Womens Golf Equality
Women have been trying for years to be viewed as equal competition for men, especially in sports. Unfortunately, society fails to measure women's abilities on the same scale as men's abilities. Golf is one of few sports that show great potential for women and men to compete on the same level. Recently, there have been many developments in the world of women's golf.
Women's golf has been become extremely popular over the past few years and there are currently as many professional women golfers as there are men. Golf equipment companies have also recognized the amount of women interested in the sport and have customized many pieces of golf equipment including golf clubs, drivers and golf bags to be more comfortable for women. You can also have your own golf equipment custom-made; making golfing more comfortable and efficient for women since men's clubs were often to big. These are just a few of the steps which have been taken to welcome women into the world of golf and ensure that they are comfortable and treated as equally as possible.

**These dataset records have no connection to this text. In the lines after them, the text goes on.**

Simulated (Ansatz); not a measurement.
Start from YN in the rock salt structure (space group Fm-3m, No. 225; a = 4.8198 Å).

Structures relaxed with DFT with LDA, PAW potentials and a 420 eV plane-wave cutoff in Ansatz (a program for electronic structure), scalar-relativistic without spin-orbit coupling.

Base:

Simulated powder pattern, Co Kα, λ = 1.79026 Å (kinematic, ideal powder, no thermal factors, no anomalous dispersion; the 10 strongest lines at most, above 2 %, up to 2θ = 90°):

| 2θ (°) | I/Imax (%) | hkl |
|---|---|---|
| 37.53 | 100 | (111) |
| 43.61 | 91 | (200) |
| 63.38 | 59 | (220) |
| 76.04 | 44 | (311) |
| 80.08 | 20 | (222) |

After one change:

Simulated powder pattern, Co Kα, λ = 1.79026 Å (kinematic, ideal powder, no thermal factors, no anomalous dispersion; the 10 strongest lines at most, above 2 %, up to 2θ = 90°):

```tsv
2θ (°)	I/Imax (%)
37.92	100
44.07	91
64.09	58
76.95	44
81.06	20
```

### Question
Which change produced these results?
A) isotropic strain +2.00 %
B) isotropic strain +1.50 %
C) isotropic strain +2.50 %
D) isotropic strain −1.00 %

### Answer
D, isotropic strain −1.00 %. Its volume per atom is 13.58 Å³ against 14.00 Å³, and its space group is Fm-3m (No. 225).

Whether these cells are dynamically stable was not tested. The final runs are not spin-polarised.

Women's golf associations such as the LPGA have also contributed to the popularity of women's golf and given women the respect they deserve. Women golfers are now featured in Golf Digest magazine, Golf for Women and a number of other magazines dedicated strictly to women's golf. Videos and TV shows are also contributing to the popularity of this sport and giving women the "drive" they need to pursue careers in this field.
It was not until earlier this year, that women's golf took a leaping step in the right direction when professional golfer and top LPGA player, Annika Sorenstam was told she could play against the men in a PGA tournament. Many people predicted how they thought Sorenstam would do when she teed-off against some of the best male golfers in the world. Some people had positive encouragement to contribute while others were chauvinistic and down-right rude.
Phil Mickelson, 2nd in the overall moneymaking standings last year, had no problem playing against a woman and claimed that he thought Sorenstam would end up 20th overall, when she predicted herself to be 28th. Other golf professionals were not so eager to give Sorenstam the benefit of the doubt. Vijah Singh actually resigned from the tournament because he felt he could not play with a women. He claimed that Sorenstam simply "did not belong" in a men's tournament.
Nonetheless, having a woman play in the PGA, even for a short while, was a huge accomplishment which could potentially pave the road for future development in women's golf.